Exploratory Data Analysis (EDA) Flashcards
This flashcards checks various EDA methods
What is Exploratory Data Analysis (EDA)?
A process of analyzing and summarizing datasets to uncover patterns, detect anomalies, and check assumptions before modeling.
EDA helps understand the structure and quality of data.
Which library is most commonly used for EDA in Python?
Pandas
Pandas provides powerful tools for data manipulation and summary statistics.

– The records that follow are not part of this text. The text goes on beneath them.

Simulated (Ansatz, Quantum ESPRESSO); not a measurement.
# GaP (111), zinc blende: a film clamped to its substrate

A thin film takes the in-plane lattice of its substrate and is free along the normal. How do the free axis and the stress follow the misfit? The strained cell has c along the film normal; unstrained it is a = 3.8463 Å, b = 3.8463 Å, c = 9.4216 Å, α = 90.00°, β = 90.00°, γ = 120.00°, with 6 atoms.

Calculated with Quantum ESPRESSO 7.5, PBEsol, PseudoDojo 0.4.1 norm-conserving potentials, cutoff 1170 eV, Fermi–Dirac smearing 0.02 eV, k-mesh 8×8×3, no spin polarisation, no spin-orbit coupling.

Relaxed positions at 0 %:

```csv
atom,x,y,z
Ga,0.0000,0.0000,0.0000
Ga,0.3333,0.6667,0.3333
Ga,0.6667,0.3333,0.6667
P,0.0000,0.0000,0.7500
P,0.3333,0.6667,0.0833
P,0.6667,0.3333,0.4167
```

What function in pandas displays the first few rows of a dataset?
df.head()
What function is used to check the number of rows and columns in a dataset?
df.shape
Returns a tuple (rows, columns).
What method provides an overview of the dataset, including column data types and missing values?
df.info()
Useful for checking null values and data types.
Fill in the blank:
The method to calculate summary statistics for numerical columns is ___.
df.describe()
This function provides statistics like mean, median, min, max, and quartiles.
Which pandas function counts unique values in a categorical column?
df[“column”].nunique()
The .nunique() method tells how many unique values exist.
What method checks for missing values in a dataset?
df.isnull().sum()
It returns the count of missing values per column.
True or False:
The .dropna() method removes all rows with missing values.
TRUE
Be cautious when using .dropna(), as it may remove important data.
How do you replace missing values in a column with the mean?
df[“column”].fillna(df[“column”].mean(), inplace=True)
This fills missing values with the column’s mean.
What function in pandas detects duplicate rows?
df.duplicated()
Returns a Boolean series indicating duplicate rows.
Which visualization is used to check the distribution of a numerical column?
Histogram
Histograms show the frequency distribution of numerical values.
What is the purpose of a boxplot in EDA?
To visualize the spread of data and detect outliers.
Boxplots display quartiles and outliers.
Which measure of central tendency is most affected by outliers?
Mean
The mean is pulled in the direction of extreme values.
What statistical measure is used to detect skewness?
Skewness coefficient
A skewness value > 0 indicates right-skewed data; < 0 indicates left-skewed data.
True or False:
A correlation value of 0 means two variables are unrelated.
TRUE
A correlation of 0 indicates no linear relationship, but they may still be related in other ways.
What visualization is commonly used to display correlations?
Heatmap
A heatmap visualizes correlation coefficients using colors.
What does a scatter plot show?
The relationship between two numerical variables.
Useful for identifying trends and correlations.
Fill in the blank:
A categorical variable is best visualized using a ___.
Bar plot
A bar plot shows the count or proportion of categories.
How do you create a scatter plot using Seaborn?
sns.scatterplot(x=”col1”, y=”col2”, data=df)
Scatter plots help visualize trends between two numerical variables.
Which method groups data by a categorical column?
df.groupby(“column”)
Allows aggregation of data by categories.
What is the difference between a histogram and a bar plot?
A histogram is for numerical data, while a bar plot is for **categorical **data.
Histograms group data into bins; bar plots show distinct categories.
True or False:
Outliers should always be removed.
FALSE
Outliers should be analyzed before deciding to remove them.
What statistical method detects outliers based on quartiles?
Interquartile Range (IQR)
Outliers are values beyond Q1 - 1.5IQR or Q3 + 1.5IQR.